Denzel Washington Talks New Film 'Roman J. Israel, Esq.'

Guideposts Senior Digital Editor Brooke Obie speaks with Denzel Washington, co-star Carmen Ejogo and screenwriter-director Dan Gilroy about their inspiring new motion picture, Roman J. Israel, Esq.

Brooke Obie: Thank you so much for coming and talking to us today at Guideposts. What we really loved about this film, Roman J. Israel, Esq., was that it has this great element of a crisis of faith.

Denzel Washington: Right.

BO: And I think that's something that so many of our viewers and readers can relate to, so what was it about this character and this story that you wanted to tell?

DW: Just the fact that his name was Roman Israel, and who knows what the J stands for? Joseph? Joe? Jesus? Jehovah? He has faith in the law, so he's Old Testament. 

[film clip]
Judge: I'm going to hold you in contempt if you continue to pursue this.

Roman: You're asking me to obey an erroneous court decision. You tell me to wait; in my experience wait means...

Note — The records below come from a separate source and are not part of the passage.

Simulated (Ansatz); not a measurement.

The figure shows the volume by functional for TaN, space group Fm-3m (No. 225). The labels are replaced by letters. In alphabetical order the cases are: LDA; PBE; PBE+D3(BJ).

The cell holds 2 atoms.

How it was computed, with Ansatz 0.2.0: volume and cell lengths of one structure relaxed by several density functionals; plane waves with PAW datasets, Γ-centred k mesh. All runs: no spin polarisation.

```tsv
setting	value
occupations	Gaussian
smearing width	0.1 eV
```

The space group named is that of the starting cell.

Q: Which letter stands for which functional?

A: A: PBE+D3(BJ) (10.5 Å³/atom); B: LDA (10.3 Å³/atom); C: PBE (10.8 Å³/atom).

Judge: [bangs gavel] OK, I find you in contempt.

[end film clip]

Dan Gilroy: Almost biblically, he's been carrying this faith, and events conspire. The world breaks him. 

[film clip]
Roman: You're firing me? ... I'm tired of doing the impossible for the ungrateful.

[end film clip]

BO: When Roman loses hope, Carmen Ejogo's character, Maya, reminds him to keep the faith.

Carmen Ejogo: There's some people, though, who just wake up and they know that they have to contribute and they have to be of service to others, and I think Myra's one of those people that understands that it's not someone else's work. It's her job, even if it means that there is burdon and sacrifice and things that she has to give up.

DG: My conscience is convicting me all the time that I'm not doing enough, so I'm in awe of people who who pursue things selflessly for a cause and have a belief and faith in something bigger than themselves. It's a beautiful thing; it gets you up in the morning and it guides you and keeps you steady, but there's a price that gets paid at that at times. I'm sure many of your viewers and listeners understand. You carry this around, and the world doesn't support it a lot of times; you don't get any kudos for it, you don't get any reward for it.

CE: Yeah, I've felt like that a lot in my career, it's like, well, where is this going? But if I remind myself why I got into it, that it wasn't necessarily about accolades or appreciation from the outside in, it's really about do I feel good about the body of work I'm putting together? If my work feels like it makes any small contribution to making somebody else think or feel or feel better, then I can justify the bad days.

BO: What would you say that you want viewers to walk away from this film with?

DW: Don't step over Roman Israels. You know, they're out there; not everybody is smooth and sexy, you know, and give people a chance. Fight for what you believe in; reach out and help others. I wish I had the conviction that he does. That ought not be rare--and maybe it's not, but it's not necessarily celebrated. But it's ok that it's not celebrated; do it anyway.